Fiscal Year 2008 Revenues up 79% to $154 Million

Forecasts Fiscal 2009 Revenues of $200 Million Along with Significantly Improved Profitability

HOUSTON--(BUSINESS WIRE)-- KMG Chemicals, Inc. (NASDAQ: KMGB), a global provider of specialty chemicals in niche markets, today announced financial results for the fiscal fourth quarter and year ended July 31, 2008. Effective December 31, 2007, five months into KMG’s fiscal year, the Company acquired an Electronic Chemicals business whose results are included as of the date of acquisition.

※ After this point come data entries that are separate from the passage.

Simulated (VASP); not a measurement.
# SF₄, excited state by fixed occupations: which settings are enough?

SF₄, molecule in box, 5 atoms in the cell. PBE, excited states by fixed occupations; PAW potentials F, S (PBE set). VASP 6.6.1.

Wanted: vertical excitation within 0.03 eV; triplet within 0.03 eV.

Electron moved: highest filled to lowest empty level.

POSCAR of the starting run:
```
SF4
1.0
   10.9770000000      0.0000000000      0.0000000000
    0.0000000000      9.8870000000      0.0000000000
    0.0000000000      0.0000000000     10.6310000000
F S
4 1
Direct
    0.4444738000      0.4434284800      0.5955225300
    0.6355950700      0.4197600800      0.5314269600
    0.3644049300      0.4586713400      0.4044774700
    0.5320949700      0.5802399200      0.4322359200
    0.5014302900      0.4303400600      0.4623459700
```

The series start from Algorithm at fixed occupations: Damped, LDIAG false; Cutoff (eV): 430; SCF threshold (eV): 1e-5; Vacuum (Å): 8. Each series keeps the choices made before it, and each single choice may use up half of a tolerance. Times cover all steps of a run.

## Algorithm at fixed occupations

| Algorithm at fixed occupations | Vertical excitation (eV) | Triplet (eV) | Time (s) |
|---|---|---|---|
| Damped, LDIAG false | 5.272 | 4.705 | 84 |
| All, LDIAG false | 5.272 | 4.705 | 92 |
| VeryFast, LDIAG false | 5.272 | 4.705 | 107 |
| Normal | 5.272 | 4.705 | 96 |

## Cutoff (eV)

For the fourth quarter ended July 31, 2008, net sales were $51.4 million, resulting in $2.0 million of operating income, $1.2 million in income from continuing operations before income taxes, net income of $571,000 and diluted EPS from continuing operations of $0.05. In the prior fiscal year period, net sales were $23.6 million, resulting in operating income of $3.4 million, $3.3 million in income from continuing operations before income taxes, net income of $2.0 million and diluted EPS from continuing operations of $0.18. Of the $51.4 million in net sales in the final quarter of fiscal 2008, Animal Health contributed $3.2 million, Wood Treating contributed $21.7 million and Electronic Chemicals contributed $26.4 million. In the fourth quarter of fiscal 2007, Animal Health generated net sales of $3.7 million and Wood Treating generated $19.9 million respectively.

For fiscal 2008, the Company reported net sales of $154.4 million, a 79% increase over fiscal 2007, primarily due to its Electronic Chemicals acquisition and strong sales in its Creosote segment. Net income from continuing operations was $5.7 million or $0.50 per diluted share compared to $9.2 million or $0.83 per diluted share in fiscal 2007. Net income for fiscal 2008 was $5.4 million compared to $8.8 million in fiscal 2007. The decline in profitability was primarily due to a sales shortfall in two high margin product lines, Animal Health and Penta, along with a dramatic increase in the cost of a Penta raw material. The shortfall in revenues for each segment occurred primarily in the third fiscal quarter. Of note, in the first quarter of fiscal year 2008, the Company discontinued operations of its herbicide product line (MSMA), which had comprised its agricultural chemical segment.

Segment Overview

As previously reported, in the second half of fiscal 2008, demand for Animal Health pesticides, particularly high margin ear tag products, was down significantly due to a number of factors, including the delay in the onslaught of the fly season due to unseasonably cool spring weather in key markets, coupled with higher feed, fuel and fertilizer prices, which curtailed discretionary purchases by cattle growers. As a result, Animal Health sales were $11.7 million in fiscal 2008 compared to $14.1 million in the prior fiscal year.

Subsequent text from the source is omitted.